The full text of an article that Wang contributed to The Nikkei follows:

It is an inevitable demand from the people, and a responsibility of all governments, that product quality is improved and food safety ensured as the development of the global economy and societal progress steadily improve living standards.

The Chinese government attaches great importance to ensuring that quality goods and safe food products are delivered to the market, because such measures are necessary to guarantee the steady growth of the domestic economy, as well as to protect the lives and health of the 1.3 billion Chinese people. They are also essential if a major trading nation like China is to earn the trust of the global market.

Beijing has already enacted 34 related laws and regulations, setting more than 20,000 national standards. This oversight covers all aspects of the national economy -- from production and transport, to retail and exports and imports. The government is making steady efforts to upgrade the departments and personnel charged with overseeing the hygiene and quality standards of industrial and agricultural products.

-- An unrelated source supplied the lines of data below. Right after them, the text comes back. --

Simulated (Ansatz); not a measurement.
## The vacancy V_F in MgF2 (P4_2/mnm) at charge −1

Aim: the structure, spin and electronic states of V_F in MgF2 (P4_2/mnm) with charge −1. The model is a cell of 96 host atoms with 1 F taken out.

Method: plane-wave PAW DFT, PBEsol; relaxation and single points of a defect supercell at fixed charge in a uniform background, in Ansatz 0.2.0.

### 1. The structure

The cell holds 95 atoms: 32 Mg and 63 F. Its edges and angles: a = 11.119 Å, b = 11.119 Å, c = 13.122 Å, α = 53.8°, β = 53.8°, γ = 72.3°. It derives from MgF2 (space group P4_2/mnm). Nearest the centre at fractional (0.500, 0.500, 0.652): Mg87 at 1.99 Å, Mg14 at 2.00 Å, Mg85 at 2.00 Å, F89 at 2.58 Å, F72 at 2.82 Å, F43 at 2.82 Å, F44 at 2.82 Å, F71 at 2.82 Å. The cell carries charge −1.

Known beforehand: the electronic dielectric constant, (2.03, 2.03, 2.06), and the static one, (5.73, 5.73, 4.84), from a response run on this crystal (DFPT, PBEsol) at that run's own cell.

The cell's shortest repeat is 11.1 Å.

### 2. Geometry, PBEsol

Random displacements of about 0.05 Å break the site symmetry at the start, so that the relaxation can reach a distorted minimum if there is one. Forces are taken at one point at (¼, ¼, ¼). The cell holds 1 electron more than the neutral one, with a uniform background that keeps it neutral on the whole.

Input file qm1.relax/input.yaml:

Related government frameworks, including legislation, product quality standards, testing and oversight, are being bolstered by the day. China's system for ensuring that the quality of its exports meet internationally mandated standards has indeed been put in place, though it may require further improvement in the future.

The quality of Chinese industrial goods and the safety of Chinese food products have notably improved in step with rapid economic growth and social progress, meeting the ever-rising demand from domestic and overseas markets and thus winning recognition from a wide range of consumers both at home and abroad.

But China is still a developing country in the process of industrializing. There is a significant disparity in the pace of economic development between urban and rural areas, limiting the growth of the domestic market.

Technology and quality control levels are also uneven across Chinese companies, because a multitude of small businesses are operating all over the nation. As such, a small number of firms still must fully recognize the need and responsibility to make and ship safe, high-quality products.

I might also add that China still lags behind advanced countries in such areas as drafting new product-safety standards and revising existing ones quickly; ensuring cooperation among government agencies that oversee different industrial sectors; and adequately training government inspectors and devising cutting-edge inspection methods. We will need to work steadily for some time to solve these problems.

China and Japan are important trading partners. Generally speaking, industrial and food products traded between China and Japan are of high quality and safety standards. More than 99% of Chinese and Japanese food exports bound for each other in 2007 passed each country's safety tests when their samples were subjected to such testing, according to Japan's Ministry of Health and China's General Administration of Quality Supervision, Inspection and Quarantine.

As bilateral economic ties steadily expand, some products exported by Japan and China to each other have recently raised quality and safety concerns. But those items are only a minuscule portion of an ever-growing list of goods exported to each other, and in no way represent the product-quality and food-safety standards of both countries' products.

The bilateral relationship has entered a new stage of development under the guidance of top Chinese and Japanese leaders who are pushing to deepen ties in such a way as to strategically benefit both nations.

It is of great practical significance that possible cooperation on ensuring product quality and food safety has been put high on the agenda for the Second China-Japan High-Level Economic Dialogue, which will be held shortly. Both countries should consider cooperating fully in this area from a long-term perspective, through this and other dialogues.

Participants in the upcoming meeting will likely discuss ways to promote various personnel exchanges and to jointly devise effective quality control systems. The Japanese government has extensive experience overseeing quality control and food safety practices at firms in general, and at midsize and small ones in particular. Our government will be able to learn much from its counterpart in this respect.

Beijing will seek to bolster its ability to ensure Chinese product quality and food safety by improving the existing mechanism to notify trading partners of potential problems quickly. This will allow the government to upgrade its ability to swiftly respond to possible problems and solve them in a timely and satisfactory fashion.

Beijing calls on Tokyo to bolster bilateral cooperation in ensuring product safety, with an emphasis on such industrial categories as machinery, electronics, textiles, chemicals and farm produce. Such cooperation would include promoting exchanges of personnel charged with drafting relevant legislation, with setting required standards and with devising certification programs. Furthermore, Chinese and Japanese authorities involved in cracking down on counterfeit and shoddily made goods should strengthen current cooperation.

It is a never-ending process to improve product quality and food safety in line with scientific advances and technological innovation. I hope that both governments will step up bilateral cooperation in a forthright and businesslike manner, creating an environment conducive to steady growth in mutually beneficial economic and trade ties -- thus bringing further happiness to their citizens.